Dear Bill Gates, Control-Alt-Delete was not a mistake
Four years ago, Bill Gates called forcing users to press the Control-Alt-Delete key combination to log into a PC a mistake, saying it was an IBM engineer who insisted on using the keys at the time. Yesterday, he admitted for a second time that the Ctrl-Alt-Delete function on Windows (and DOS before that) was a mistake. Speaking to Bloomberg, he said he wished he had pushed for a single login key, which is how it works on any Mac — you just press a key and log in.
On Windows today, you barely need to know about the key combination. In Windows 10, for example, you can click anywhere on the screen. That’s not the case in a company setting, though, where many versions of Windows still force you to press those three keys. “If I could make one small edit, I’d make that a single key,” Gates admitted during a panel discussion.

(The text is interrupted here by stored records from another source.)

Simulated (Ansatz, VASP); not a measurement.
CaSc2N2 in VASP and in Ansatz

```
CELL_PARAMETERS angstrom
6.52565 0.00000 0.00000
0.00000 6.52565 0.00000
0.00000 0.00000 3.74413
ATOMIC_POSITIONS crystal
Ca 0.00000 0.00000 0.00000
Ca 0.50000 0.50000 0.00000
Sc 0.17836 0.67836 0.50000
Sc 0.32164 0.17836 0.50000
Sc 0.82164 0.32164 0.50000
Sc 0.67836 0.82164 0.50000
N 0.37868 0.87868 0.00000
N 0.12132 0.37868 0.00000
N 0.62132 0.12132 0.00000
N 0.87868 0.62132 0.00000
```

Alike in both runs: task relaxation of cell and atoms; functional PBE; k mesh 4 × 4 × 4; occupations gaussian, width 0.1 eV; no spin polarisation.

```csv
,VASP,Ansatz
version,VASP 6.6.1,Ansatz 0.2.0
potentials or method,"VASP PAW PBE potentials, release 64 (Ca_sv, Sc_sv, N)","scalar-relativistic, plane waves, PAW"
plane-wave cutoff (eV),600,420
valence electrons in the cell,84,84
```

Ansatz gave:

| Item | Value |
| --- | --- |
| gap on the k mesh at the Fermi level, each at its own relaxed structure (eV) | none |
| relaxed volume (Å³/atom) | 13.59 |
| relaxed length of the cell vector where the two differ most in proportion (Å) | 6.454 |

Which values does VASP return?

But the curious thing about Bill Gates’ regret is that the key command actually set DOS and Windows apart and gave the company some much-needed quirkiness. It’s a bad key combination…but a good differentiator.
Here’s one reason for that. At the time (the ’70s), a computer was a beige box full of components. Usability, who cares? The idea of mass producing a computer, or even an operating system, was still new, and companies like Apple were basically home-brewed, along with the products they produced. Gates is looking back with an eye to editing history a bit, but in my view, Ctrl-Alt-Delete is all part of the PC lexicon — a hallmark of what made Microsoft, and the industry at large, such an interesting, if flawed, endeavor.
Today, no one would ever think of using complex key commands. You could argue that the trend to use more icons and more swipes has gone too far — apps like Snapchat are the exact opposite of the Ctrl-Alt-Delete mentality, and just as confusing (especially to anyone over a certain age). As someone who was actually alive when computers came into fruition, I remember that sense of being “in the know” about Ctrl-Alt-Delete as a way to log in or to reboot a computer. I took pride in being able to help others learn the obscure commands. We haven’t even talked about using the Command prompt in Windows back when I was in college, or the macro recorder, knowing how to type a URL directly into a browser window, or doing any coding at all — even the basic stuff in a simplified programming environment.
It was the entire concept of having some tacit knowledge about computing that birthed the industry, and the information we handed down (sometimes on a floppy disk) or talked about after work that gave Information Technology a name and an identity, and gave me (in the ’90s) a paycheck.
Maybe it is the fact that things were a little archaic and complex that gave computing its mystique in the early days, that same sense you get today when you know how to fly a drone without crashing it or can find some of the hidden features on an iPhone. This is not an argument about making computing more complex on purpose; it’s an argument that says a dash of complexity in the beginning is all part of the canon that helps create the industry.